How virtual and augmented reality could provide an empathy tool to disguise victims of CSRV and increase levels of justice
An interview with Jaye Ho, a Frontier Tech Pioneer
A lifetime ago, a young woman cut her hair and put on a pair of loose fitting trousers. For years, she did everything possible to disguise her gender and live life as a boy. For her and many other women, it was the only way to escape the threats of conflict related sexual violence across the country she lived in.
There’s a painting of this woman hanging in the office of a civil servant in East Sussex, UK, with her face painted over: a reference to the disguise which saved her life all those years ago in war-torn Malaysia. The character still peeks out with one eye though, watching for danger from behind the sharp geometric shapes which keep her identity hidden.
Jaye Ho is the artist behind this painting. It’s one of many pieces she’s created while exploring the role of disguise for victims and survivors of conflict related sexual violence. Within the FCDO she is the Deputy Head of Conflict Related Sexual Violence (CSRV) Accountability, exploring how to strengthen accountability for these crimes.
The use of rape and sexual violence during war and conflict is still widespread today, but prosecutions are depressingly low
For victims of conflict related sexual violence, journeys to justice are long, painful and infamously unfruitful. The low persecution rates and low numbers of victims coming forward results in perceived impunity for these crimes. “In some areas, perpetrators live in the same communities as the victim, and many threatened or even killed if they step forward to seek justice.” Jaye tells me, explaining that their cases can sometimes be up against very powerful people.

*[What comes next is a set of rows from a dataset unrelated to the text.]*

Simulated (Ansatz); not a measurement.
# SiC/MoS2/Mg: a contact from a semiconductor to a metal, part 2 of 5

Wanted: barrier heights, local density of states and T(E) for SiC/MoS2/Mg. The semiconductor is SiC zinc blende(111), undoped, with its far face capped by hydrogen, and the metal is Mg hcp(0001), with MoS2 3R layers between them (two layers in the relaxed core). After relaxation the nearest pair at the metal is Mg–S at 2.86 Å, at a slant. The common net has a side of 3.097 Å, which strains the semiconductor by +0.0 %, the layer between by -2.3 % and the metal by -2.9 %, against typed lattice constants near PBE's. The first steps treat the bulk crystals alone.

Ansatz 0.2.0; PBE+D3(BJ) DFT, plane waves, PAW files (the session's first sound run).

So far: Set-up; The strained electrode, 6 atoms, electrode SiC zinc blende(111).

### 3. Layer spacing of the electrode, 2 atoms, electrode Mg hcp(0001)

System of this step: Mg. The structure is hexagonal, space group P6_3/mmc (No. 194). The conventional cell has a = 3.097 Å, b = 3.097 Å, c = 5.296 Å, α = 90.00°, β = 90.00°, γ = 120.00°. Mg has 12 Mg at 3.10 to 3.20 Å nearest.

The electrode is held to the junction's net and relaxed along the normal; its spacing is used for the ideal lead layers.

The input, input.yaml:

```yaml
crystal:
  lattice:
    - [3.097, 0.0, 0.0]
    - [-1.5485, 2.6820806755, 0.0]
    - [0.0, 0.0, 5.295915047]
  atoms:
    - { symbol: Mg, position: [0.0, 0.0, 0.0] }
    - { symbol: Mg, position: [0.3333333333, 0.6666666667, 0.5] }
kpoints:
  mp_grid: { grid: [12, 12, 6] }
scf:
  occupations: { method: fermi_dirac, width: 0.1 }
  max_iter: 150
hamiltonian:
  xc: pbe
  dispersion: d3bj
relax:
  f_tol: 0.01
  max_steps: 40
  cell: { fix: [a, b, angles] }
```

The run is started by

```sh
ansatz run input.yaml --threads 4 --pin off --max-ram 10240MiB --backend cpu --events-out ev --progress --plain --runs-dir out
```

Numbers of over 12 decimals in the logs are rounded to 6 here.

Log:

Those who step forward face repeating their painful experiences over and over: perhaps to NGOs, first responders and journalists, before they begin to stand in front of various people in court.
“I can’t imagine how much courage that requires: to actually step forward and say, “No, I want to seek justice, despite the risk of being re-traumatised and facing stigma, even though it’s a very slim chance of success, and then being in court and standing metres away from people who have sexually violated you.”
For the victims brave enough to take the journey, their stories may be heard in an environment where accuracy is questioned. These testimonies could be the only evidence to finding a perpetrator guilty.
Evidence is thinner still when every human aspect is stripped away from a story. Jaye explains that in order to protect a victim’s identity, in some courts the process is to record an interview, pixelate their face, and use voice distortion to alter the voice. “I understand why, but then what do you have? A pixelated robot talking about a faraway experience.”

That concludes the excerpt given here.